Kan. Appeals Court Affirms State USF Cap
A $30 million Kansas cap on state USF is constitutional, the Kansas Court of Appeals ruled last week. The court affirmed a decision by the state’s Shawnee District Court in Blue Valley Tele-Communications v. Kansas Corporation Commission (KCC).
The state appeals court rejected Blue Valley and other rural local exchange carriers’ challenge of the Kansas USF (KUSF) cap. The cap became law in 2013 but wasn't reached until 2021. When that happened, the KCC prorated KUSF payments to RLECs. The carriers sued the commission, arguing implementing the cap was an unconstitutional taking in violation of the Fifth and 14th amendments since they wouldn’t be able to earn a state-prescribed rate of return on investments.
Judge Angela Coble disagreed. “We find that some undefined diminished profit -- the amount of which is unclear because the RLECs did not provide that evidence -- does not alone amount to an unconstitutional taking.” Judges Stephen Hill and Gordon Atcheson joined the opinion in case 125352. The RLECs’ attorneys didn’t comment Thursday.
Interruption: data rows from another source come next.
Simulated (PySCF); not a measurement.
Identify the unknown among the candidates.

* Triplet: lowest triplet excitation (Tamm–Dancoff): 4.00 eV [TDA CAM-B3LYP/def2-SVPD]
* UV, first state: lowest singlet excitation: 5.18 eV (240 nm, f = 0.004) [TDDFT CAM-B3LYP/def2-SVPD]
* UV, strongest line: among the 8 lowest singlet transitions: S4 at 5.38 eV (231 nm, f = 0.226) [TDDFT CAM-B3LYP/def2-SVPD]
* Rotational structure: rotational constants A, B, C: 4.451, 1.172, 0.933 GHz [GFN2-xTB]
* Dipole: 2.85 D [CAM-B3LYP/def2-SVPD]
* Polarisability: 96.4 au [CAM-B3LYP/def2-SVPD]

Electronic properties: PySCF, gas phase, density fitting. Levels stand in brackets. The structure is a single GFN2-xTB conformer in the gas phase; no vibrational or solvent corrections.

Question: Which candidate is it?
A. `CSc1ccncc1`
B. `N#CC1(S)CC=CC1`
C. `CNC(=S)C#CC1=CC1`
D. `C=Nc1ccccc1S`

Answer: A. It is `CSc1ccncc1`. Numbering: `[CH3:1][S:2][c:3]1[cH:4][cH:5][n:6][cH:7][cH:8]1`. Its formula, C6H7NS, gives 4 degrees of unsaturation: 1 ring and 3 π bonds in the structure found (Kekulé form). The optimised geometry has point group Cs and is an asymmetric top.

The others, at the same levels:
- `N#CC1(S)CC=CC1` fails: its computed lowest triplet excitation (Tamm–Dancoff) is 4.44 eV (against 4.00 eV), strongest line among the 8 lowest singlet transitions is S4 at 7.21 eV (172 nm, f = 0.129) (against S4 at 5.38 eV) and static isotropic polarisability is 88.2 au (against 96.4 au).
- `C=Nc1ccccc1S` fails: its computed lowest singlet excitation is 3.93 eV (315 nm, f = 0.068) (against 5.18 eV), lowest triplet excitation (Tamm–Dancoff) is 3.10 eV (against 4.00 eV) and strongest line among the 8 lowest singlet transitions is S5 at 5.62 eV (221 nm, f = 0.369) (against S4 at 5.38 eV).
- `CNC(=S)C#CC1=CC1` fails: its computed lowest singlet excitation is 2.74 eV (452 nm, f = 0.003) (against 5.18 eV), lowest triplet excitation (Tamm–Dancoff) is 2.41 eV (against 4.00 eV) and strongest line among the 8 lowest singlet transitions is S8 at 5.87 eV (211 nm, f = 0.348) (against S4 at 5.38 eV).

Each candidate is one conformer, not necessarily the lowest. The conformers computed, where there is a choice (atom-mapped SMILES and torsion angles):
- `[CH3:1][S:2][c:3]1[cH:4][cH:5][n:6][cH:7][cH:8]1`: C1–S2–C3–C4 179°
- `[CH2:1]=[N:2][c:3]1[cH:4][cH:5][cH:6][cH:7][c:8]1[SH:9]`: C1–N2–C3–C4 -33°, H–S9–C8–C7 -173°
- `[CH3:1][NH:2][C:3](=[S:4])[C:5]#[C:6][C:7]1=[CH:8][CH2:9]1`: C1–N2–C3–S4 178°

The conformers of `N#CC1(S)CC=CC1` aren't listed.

U.S. Supreme Court and Kansas case law show “the district court correctly held that a reduction in profit does not amount to a confiscatory taking under the Fifth Amendment,” Coble said. In the 1989 case Duquesne Light v. Barasch (488 U.S. 299), the U.S. Supreme Court rejected utilities' argument that implementing a new Pennsylvania law constituted a taking and said a profit reduction isn't always confiscatory, said Coble: Unlike in that case, the Kansas law wasn’t new.
Although "there is some evidence ... the RLECs will experience diminished profits, no specific numbers or other concrete evidence were provided as to the magnitude of the lost profits,” the judge said. "The mere fact that the RLECs will lose profits, in and of itself, is not enough to establish a constitutional taking. The RLECs have simply not shown that their loss of profits, without evidence of the precise loss and resulting effect on their bottom lines, falls outside the range of reasonableness such as to be considered unjust and thus confiscatory.”
The cap also doesn’t violate a Kansas law requiring LECs to choose rate-of-return or price-cap regulation, wrote Coble. "RLECs are free to continue operating under rate of return regulation, they must simply do so with the understanding that any KUSF support to RLECs is capped at $30 million.” She also rejected RLECs’ argument that the cap violates state law saying KUSF support may be modified only as a result of changes to intrastate embedded costs, revenue requirements, investments or expenses. Those factors are used determine KUSF support, but the law also says explicitly that the support is subject to the annual cap, she said.
The court also rejected an argument the cap violates a state law that says carriers of last resort are entitled to recover their costs in that role. "The RLECs presented no evidence to show that they are unable to recover the costs of serving as the carrier of last resort,” wrote Coble. “Again, they only argued they would realize less profit. As the district court succinctly held: 'The RLECs conflate costs with profit,' and we agree.”